The rent is too damn high

Photo: Pexels

Photo: Pexels

The housing crisis runs deeper than high rents. We live in hovels. Our kids grow up breathing mould in damp tower blocks. We shell out arbitrary fees to letting agents who do nothing useful. The bedroom tax leaves families vulnerable to sudden eviction, tearing up the roots we’ve laid in communities, and banishing us from our jobs, our schools, and our friends. An increasing proportion of our wage packets are being hoovered up by housing costs; UK renters spend a reported average of 41% of their earnings just to keep a roof over their heads. 

The places that we live in aren’t a trivial matter. Simple things, like the amount of floor space we have per person, have huge knock-on effects. They have a profound and measurable influence on everything from the quality of our relationships to our risk of health conditions such as depression or asthma – and British homes are the smallest in Europe.

The only serious answer to all this is a massive program of social housing construction, the public buying up or confiscation of existing private rental properties, and the opening up of empty homes. These are demands we will never see realised without mass pressure, and such pressure does not exist yet. But a stepping stone towards it – rent control – is well within reach. If we’re going to live like crap, we can at least stop paying through the nose for it.

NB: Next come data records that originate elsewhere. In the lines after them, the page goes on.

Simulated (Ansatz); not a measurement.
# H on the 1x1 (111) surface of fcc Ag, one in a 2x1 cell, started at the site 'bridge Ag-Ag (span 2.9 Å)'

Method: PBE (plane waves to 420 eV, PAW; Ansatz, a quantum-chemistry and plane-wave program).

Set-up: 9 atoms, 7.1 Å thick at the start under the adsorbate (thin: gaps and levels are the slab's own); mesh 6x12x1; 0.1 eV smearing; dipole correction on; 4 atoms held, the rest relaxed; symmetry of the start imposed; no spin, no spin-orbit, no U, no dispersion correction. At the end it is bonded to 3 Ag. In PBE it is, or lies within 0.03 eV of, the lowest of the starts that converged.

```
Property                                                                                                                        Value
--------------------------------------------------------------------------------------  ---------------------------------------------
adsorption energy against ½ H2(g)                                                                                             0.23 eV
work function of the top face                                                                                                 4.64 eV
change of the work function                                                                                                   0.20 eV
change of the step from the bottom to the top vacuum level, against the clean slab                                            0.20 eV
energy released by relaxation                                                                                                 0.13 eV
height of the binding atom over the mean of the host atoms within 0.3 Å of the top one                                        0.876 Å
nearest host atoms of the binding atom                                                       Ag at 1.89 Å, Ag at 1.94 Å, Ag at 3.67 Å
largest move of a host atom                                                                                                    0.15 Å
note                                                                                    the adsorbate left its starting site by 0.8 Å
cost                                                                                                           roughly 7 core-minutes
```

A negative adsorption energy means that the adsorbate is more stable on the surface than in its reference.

Rent control is a paradoxical policy in that it enjoys massive public support – 64% nationally according to Survation polling – but has almost no mainstream advocates. Many economists, including prominent Keynesians like Paul Krugman, think it’s a terrible idea. Even housing campaigning organisations like Shelter advise against it. A hint of support for the policy has come from John McDonnell and the Labour Party since Jeremy Corbyn’s election as leader, but that’s about it, and their tentative backing of it has attracted total opprobrium from critics in the press. So are rent controls sensible, or just well-meaning economic illiteracy? Can we make the cost of living fairer? Or is it a matter of sheer fiscal inevitability that my friend Stella pays £350 a month to live in an actual cupboard?

The doom-mongering around rent controls really centres on the idea that any form of price control is bad. The line of criticism is exactly the same as it is for those who are against the minimum wage, which is that if price is controlled, supply (of either housing or jobs) will fall as employers and landlords cannot make profit any more.  Let’s be clear. It’s not that price controls cannot have the effects their naysayers predict:  If you were to jack the minimum wage up to £1,000 per hour, jobs really would disappear. But few outside of the fringe right would object to the existence of any minimum wage at all. Even the Tories nominally agree with it, and propose meagre increases from time to time.

So the question simply becomes one of how we control prices. Generation Rent suggest a simple and sensible mechanism for determining fair rent costs – monthly rent is capped at one half of the annual council tax rate. So a property in Croydon with an annual council tax bill of £780 would have a maximum rent of £390 per month. The council tax bands are calculated to reflect the actual agreed values of a property, and therefore provide a stable and reasonable estimation of how much it ought to cost to stay there. Generation Rent allows for a landlord opt-out where they can go over this limit, but they must pay a 50% surcharge to a social housing fund. The focus on building social housing is welcome – it is this that will uproot the housing crisis where rent control merely eases the pain – and the suggestion that landlords foot the bill is equally so.

Enemies of rent control, rather like the historical enemies of ending child labour or equal pay for women, tend to squeal that business simply could not go on if any progressive change goes ahead. All controls are painted as the lunatic equivalent of a £1,000/ hour minimum wage, destined to hurt those the policy is designed to protect.

A good modern parallel for this is the Fight for $15 campaign in the US. Seattle-based socialist Kshama Sawant spearheaded a grassroots campaign for this increase a couple of years ago, and predictably enough the US establishment shot into overdrive, claiming that the policy would cause mass unemployment. Bosses simply cannot pay a burger-flipper $15! They’d go out of business! They’d die! Well, surprise surprise – there’s been no significant damage to the employment rate.

The fact is, employers lie about the wages they are able to pay in order to protect their profit rate, and landlords do the same with rent. That is exactly what you’d expect in a market system. But there isn’t the slightest reason we should bow to them unless they produce real, credible evidence that the tenant would lose out.  When landlords and bosses have lost their yachts and their luxury cars, when they’ve sold their villas to keep liquidity going and stand shivering in the food bank queue next to us, we can start talking. Until then, they’ll have to tighten their belts, and maybe attend some mandatory motivation workshops. We’re all in this together, after all.